A huge proportion of the examples of what the right-wing culture warriors call political correctness fall into this category. It’s not censorship when readers disagree with a newspaper columnist, even if they call her a bigot while doing so. It’s not censorship when students mount a petition objecting to a visiting lecturer. It’s not censorship when activists rally against a far right group.

These are, on the contrary, textbook examples of free speech – and yet they’re routinely trotted out as evidence of left-wing PC censoriousness.

Yes, some left-wing activists do call for the powers-that-be to censor racists or homophobes or other reactionaries. Yet, precisely because the state makes a dubious ally for progressives, instances of this kind of PC censorship are far scarcer than the media coverage would have us think.

The Andrew Bolt case, routinely cited by conservatives as the greatest instance of oppression an Australian has ever endured, provides a useful illustration. Bolt was, of course, taken to court over his writing in an action based on 18C of the Racial Discrimination Act. We can argue about the utility of that strategy as a weapon against racism. (The legal action against Bolt doesn’t seem to have diminished his prominence as a conservative agitator. On the contrary, he used his self-presentation as persecuted truth-teller to leverage his career into new platforms.)

But most commentary on the Bolt case obfuscates the actual outcome. Bolt wasn’t thrown into prison. He wasn’t fined. No-one prevented him writing. The court didn’t even order an apology. The only consequence was a requirement his newspaper publish an addendum correcting articles admitted to be factually wrong. The penalty was, in other words, far less draconian than in a standard defamation case. Whatever else 18C meant for Bolt, it didn’t entail the imposition of a Stalinist gag.

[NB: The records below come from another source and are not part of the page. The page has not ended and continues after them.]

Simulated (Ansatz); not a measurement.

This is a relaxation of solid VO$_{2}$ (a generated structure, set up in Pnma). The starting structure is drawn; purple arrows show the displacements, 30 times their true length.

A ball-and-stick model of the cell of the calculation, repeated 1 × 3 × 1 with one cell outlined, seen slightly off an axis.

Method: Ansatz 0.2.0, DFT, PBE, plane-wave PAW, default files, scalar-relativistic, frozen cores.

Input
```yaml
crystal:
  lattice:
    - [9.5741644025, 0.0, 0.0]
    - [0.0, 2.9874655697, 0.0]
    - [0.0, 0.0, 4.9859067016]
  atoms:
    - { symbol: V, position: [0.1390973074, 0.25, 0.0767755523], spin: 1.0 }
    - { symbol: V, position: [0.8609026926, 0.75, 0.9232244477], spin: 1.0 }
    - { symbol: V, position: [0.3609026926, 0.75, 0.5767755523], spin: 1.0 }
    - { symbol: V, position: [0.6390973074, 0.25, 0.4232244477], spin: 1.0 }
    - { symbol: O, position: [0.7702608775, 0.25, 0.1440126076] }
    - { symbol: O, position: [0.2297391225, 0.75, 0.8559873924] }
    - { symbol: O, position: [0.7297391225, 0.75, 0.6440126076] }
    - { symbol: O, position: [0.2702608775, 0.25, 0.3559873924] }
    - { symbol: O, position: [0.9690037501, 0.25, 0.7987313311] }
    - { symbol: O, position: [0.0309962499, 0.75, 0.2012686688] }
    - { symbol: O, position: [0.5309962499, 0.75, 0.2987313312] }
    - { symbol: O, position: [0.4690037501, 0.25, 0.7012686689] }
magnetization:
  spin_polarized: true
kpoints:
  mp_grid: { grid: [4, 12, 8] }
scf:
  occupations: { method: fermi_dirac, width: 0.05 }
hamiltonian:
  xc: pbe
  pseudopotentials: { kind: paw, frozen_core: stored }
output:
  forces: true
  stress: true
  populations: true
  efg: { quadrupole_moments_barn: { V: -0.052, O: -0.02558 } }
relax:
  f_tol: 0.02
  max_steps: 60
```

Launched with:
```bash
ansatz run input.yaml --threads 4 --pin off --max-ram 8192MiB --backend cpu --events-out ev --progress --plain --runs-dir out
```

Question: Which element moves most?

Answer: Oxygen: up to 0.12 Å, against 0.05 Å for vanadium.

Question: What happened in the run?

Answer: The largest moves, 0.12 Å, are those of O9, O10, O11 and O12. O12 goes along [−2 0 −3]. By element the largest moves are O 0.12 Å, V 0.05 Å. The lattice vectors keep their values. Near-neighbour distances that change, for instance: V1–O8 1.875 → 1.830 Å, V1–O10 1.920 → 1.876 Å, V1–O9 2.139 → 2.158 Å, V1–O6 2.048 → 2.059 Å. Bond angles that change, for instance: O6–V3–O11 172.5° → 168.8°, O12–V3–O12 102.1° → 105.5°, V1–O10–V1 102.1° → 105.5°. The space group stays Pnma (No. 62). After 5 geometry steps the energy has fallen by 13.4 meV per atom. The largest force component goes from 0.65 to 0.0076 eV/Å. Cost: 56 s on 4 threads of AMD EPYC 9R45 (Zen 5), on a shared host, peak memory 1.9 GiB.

You can find a similar gulf between outrage and actuality in almost all of these cases. If we return to the scandal about the Diversity Council, we might note that, whatever else David Morrison might be, he’s scarcely a representative of the left. The guy’s a former general, after all: it’s a little rich to lump him in with the campus agitators generally assumed to exemplify the PC push.

Furthermore, Morrison possesses no power whatsoever to control the usage of the term ‘guys’. Contrary to what O’Neill implies, the Diversity Council can’t send you to the gulag for the wrong turn of phrase. Indeed, one suspects his well-meaning video will have no impact whatsoever.

The conservative presentation of a huge left-wing apparatus enforcing a rigid orthodoxy through state coercion is a fantasy. Or, more exactly, it’s a projection – because insofar as such an apparatus exists, it’s deployed in the service of conservative values.

The most obvious example is Anzac.

In the book she wrote with Henry Reynolds, What’s Wrong with Anzac?, Marilyn Lake details the huge state-funded machine now promoting the Anzac mythology.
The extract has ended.